Why We Update Your Anti-Phishing Words (And Why You Should Care)
In this article:
If you are a contact of The Bitcoin Way, you have a set of anti-phishing words assigned to your account. These words appear in every direct email we send you. If the words are correct, the message is from us. If they are missing or wrong, it is not.
Simple system. Works every time.
But like any security measure, it only works if it stays ahead of the threats. That is why we are introducing regular updates to your anti-phishing words, starting May 5, 2026.
Why update them?
Your anti-phishing words are a shared secret between you and us. The longer a secret stays the same, the more opportunities there are for it to be exposed. Maybe you saved it in a note that someone else saw. Maybe it was visible on a screen. Maybe an old email with your words in it was accessed by someone who should not have seen it. None of these are likely. But none of them are impossible either.
It is also just good practice on our end. Nothing online is fully secure. Not for you, not for us, not for anyone. Rotating shared secrets regularly is something we believe in as a principle, not just as a reaction to a specific threat. It keeps things fresh and limits the window of exposure if anything were ever compromised on either side.
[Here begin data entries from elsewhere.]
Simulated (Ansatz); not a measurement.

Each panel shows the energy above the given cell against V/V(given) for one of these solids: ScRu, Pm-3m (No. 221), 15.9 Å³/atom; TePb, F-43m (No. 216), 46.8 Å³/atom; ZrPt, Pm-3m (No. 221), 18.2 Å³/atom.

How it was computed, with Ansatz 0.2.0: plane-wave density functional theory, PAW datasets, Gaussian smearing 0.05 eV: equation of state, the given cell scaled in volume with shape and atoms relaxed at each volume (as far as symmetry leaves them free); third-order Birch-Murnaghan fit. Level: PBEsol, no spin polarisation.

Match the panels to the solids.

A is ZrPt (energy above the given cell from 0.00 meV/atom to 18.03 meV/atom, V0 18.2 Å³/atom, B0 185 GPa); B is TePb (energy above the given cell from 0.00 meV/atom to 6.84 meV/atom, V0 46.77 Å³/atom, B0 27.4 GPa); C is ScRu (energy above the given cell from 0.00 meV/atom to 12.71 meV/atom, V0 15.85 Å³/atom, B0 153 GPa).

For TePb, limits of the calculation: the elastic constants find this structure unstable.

In Bitcoin, we do not wait for something to go wrong before we act. We prepare. Rotating your anti-phishing words on a regular basis means that even if your current words were somehow compromised, the old words stop working. The new words take over. Anyone who had the old ones can no longer use them to impersonate us.
Think of it like changing your passwords. You do not wait until someone breaks into your account. You rotate them because it is good practice.
How often will we update them?
At minimum, once a year. Sometimes more frequently if we believe it is necessary. We will always notify you in advance when an update is coming, and we will always send you both your old words and your new words in the same email so you can verify the update itself is legitimate.
What happens on update day?
On the day of the update, you will receive an email from us containing:
- Your current (old) anti-phishing words, so you can verify the email is real
- Your new anti-phishing words, which will be used in all communication going forward
From that point on, any email from us will use your new words. If you receive an email using your old words after the update, treat it as suspicious.
What you need to do
When you receive the update email:
- Verify it is real by checking that your current anti-phishing words are correct
- Save your new words in a secure location (password manager, secure note, or offline record)
- Replace the old words wherever you have them stored
- Going forward, check for the new words in every email from us
That is it. Takes less than two minutes.
What if you miss the update email?
If you do not see the update or you are unsure whether your words have been changed, contact us directly at info@thebitcoinway.com and we will confirm your current words.
A reminder of how the system works
- Every direct email from us includes your unique anti-phishing words
- If the words are correct, the message is from us
- If the words are missing or wrong, the message is not from us. Do not reply, do not click links, do not share any information
- The only exception is automated scheduling emails from Cal.com, which do not include anti-phishing words because their system does not support it
- We will never ask for your seed phrase, private keys, or wallet passwords. Ever. There is no legitimate reason for anyone to request these.
Why this matters
Phishing attacks in the Bitcoin space are getting more sophisticated. They look professional. They use familiar language. They create urgency. And they work, because most people do not have a reliable way to verify whether a message is real.
You do.
Your anti-phishing words give you a simple, definitive answer every time. And by rotating them regularly, we make sure that answer stays reliable.
This is how we operate. Verify, do not trust.